Monday, February 20, 2006

Details, People! Details!

I'm settling in for the evening -- after being off for a month, my day has shifted from "normal night owl" to "walks with the dead", apparently. I've been rustling around the house until 3 or 3:30 AM and dragging my sorry ass out of bed at 11 AM or so. This is not unexpected, of course. The last time I had any extended non-working time, my day rotated to just about opposite that of the Adorable Husband. He'd get up at 4:30, we'd have breakfast, he'd leave and I'd go to bed. Admittedly, he was in the army at the time, but I definitely became nocturnal, if not actually one of the undead afraid to emerge in daylight.

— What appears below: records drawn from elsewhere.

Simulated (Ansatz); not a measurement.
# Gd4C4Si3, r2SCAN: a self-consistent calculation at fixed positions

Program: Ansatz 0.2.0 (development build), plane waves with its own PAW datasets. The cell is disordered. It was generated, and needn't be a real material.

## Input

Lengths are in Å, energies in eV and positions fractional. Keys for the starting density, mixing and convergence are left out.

I'm a night owl, always have been. But usually my tendency to stay up futzing around is limited by the fact that I have to be at work at a reasonable hour. Remove the deadline, and I just stay up and enjoy the silence of the house and the freedom to get things done (well, the quiet things, at any rate) until the wee hours of the morning. If I have to get up at four in the morning, I'm probably better off just staying up. I simply can't go to bed at ten o'clock. I just lay there, staring at the ceiling and listening to the sonorous snoring of the Adorable Husband until I want to put a pillow over his head, just to make the noise stop. He, of course, is a morning person. A chirpy, industrious morning person. Oy.

At any rate, since I appear to have joined the ranks of the third shift workers for awhile, I've spent some time randomly reading other blogs (the link at the top of the blog lets you go to the next random blog) and seeing what other people think of the world. It's interesting -- everyone from the most eloquent observers of human nature to the barely-literate have blogs. They are in turns funny, sad, dramatic, banal, informative, provoking. Much like having a random conversation with someone on the bus; you never quite know what kind of turn it will take.

But I have a nit to pick with an awful lot of blog authors -- update the template of your blog. I mean, really, people. It's not that hard to remove the "Link me" blurbs in the sidebar that are defaulted by all the templates. Get rid of them, replace them with something interesting, but for goodness sake, don't let them sit there like a beacon of idiocy. I'd say about 3/4 of the blogs that I scanned through today have the default links in place. Do they not notice?

If you can't be bothered to clean up the basics, it's a lot harder for me to take anything you say seriously. It's like wearing battered tennis shoes to a job interview, or misspelling someone's name on a letter. Just wrong, and noticeably sloppy. People get judged on first impressions every single day. Fair or not, lack of attention to details signals that you just don't give a damn.

Then again, I tend to (quite irrationally) discount the opinions and intelligence of people who very obviously can't put a coherent sentence together. Oh, typos aren't too bad -- everyone makes them and sometimes they slip through. But out-and-out bad grammar, wrong words (every time I see 'your' for 'you're' or 'there' for 'their' I want to throttle someone), or blatant --and correctable -- misspellings (like rouge for rogue on an RPG board, or athiest for atheist on a board discussing that very topic), my brain kicks in with "Idiot!" and my perception of the person's actual IQ drops 5-10 points. It's not that hard to look up words: just typing it in google will often result in a suggestion for the correct spelling you're looking for!

Which of course suggests that I think I am always perfect. Not on your life. I mess up and typo with the rest of them (especially when I type quickly), and I certainly hope that everyone reading it docks my "virtual IQ" a few points every time. But I can string together a competent, if not always eloquent, sentence and I do try to spell check. Not perfect by any means, but I try.

1 comment:

laurafingerson said...

Holy cow. I could spend hours going through the "next blog" links. But hey, maybe I can pretend it is for work - you know, Sociology!